Which Q-value do I select as the action from the output of my Deep Q-Network?

31 views Asked by At

I'm working on a project that involves using a Deep Q-Learning Agent to learn the appropriate way to select certain nodes of a 1000-node NetworkX Graph. My observation_space is a (1000, 3) array, with each row representing the node label, it's degree, and a variable/attribute (either 0, 1, or 2). The action_space has a (1000, 1) shape, with each element corresponding to taking an action on a specified node.

This is the code for my Deep Q Network:

def nnmodel(observation_space, action_space):

    model = tf.keras.models.Sequential()
    model.add(tf.keras.layers.Dense(128, input_shape = (None, observation_space.shape[0], observation_space.shape[1]), activation='relu'))
    model.add(tf.keras.layers.Dense(256, activation='relu'))
    model.add(tf.keras.layers.Dense(256, activation='relu'))
    model.add(tf.keras.layers.Dense(len(action_space), activation='linear'))

    model.compile(optimizer=Adam(), loss='mse', metrics = ['accuracy'])

    return model

which is, in theory and as I understand, supposed to give me the q-values from

q_values = model.predict(observation_space)
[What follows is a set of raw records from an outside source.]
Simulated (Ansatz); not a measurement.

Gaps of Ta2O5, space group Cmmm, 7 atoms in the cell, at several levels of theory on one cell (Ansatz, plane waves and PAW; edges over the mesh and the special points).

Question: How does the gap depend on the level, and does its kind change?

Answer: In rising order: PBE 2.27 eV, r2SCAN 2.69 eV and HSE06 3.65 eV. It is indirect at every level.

However, my q_values has the shape (1000, 1000) and I am unsure which "highest q-value" I should be considering that corresponds to the node that the agent should perform an action on. Is it the highest q-value entry, for which the row / column corresponds to the node the agent should be selecting? Or is it the largest row/column sum? Or is it something else entirely? Examples I've looked at online typically use np.argmax(q_values[0]), which I feel does not apply to my case.

Also, does my input_shape look correct for the problem I'm describing?

Any help is appreciated!

max_q = np.max(q_values)
position = np.where(q_values == max_q)
print(position)

This returns the index of the largest q-value. I'm unsure if this means I should be selecting the i-th/j-th node for the ith row or j-th column.

0

There are 0 answers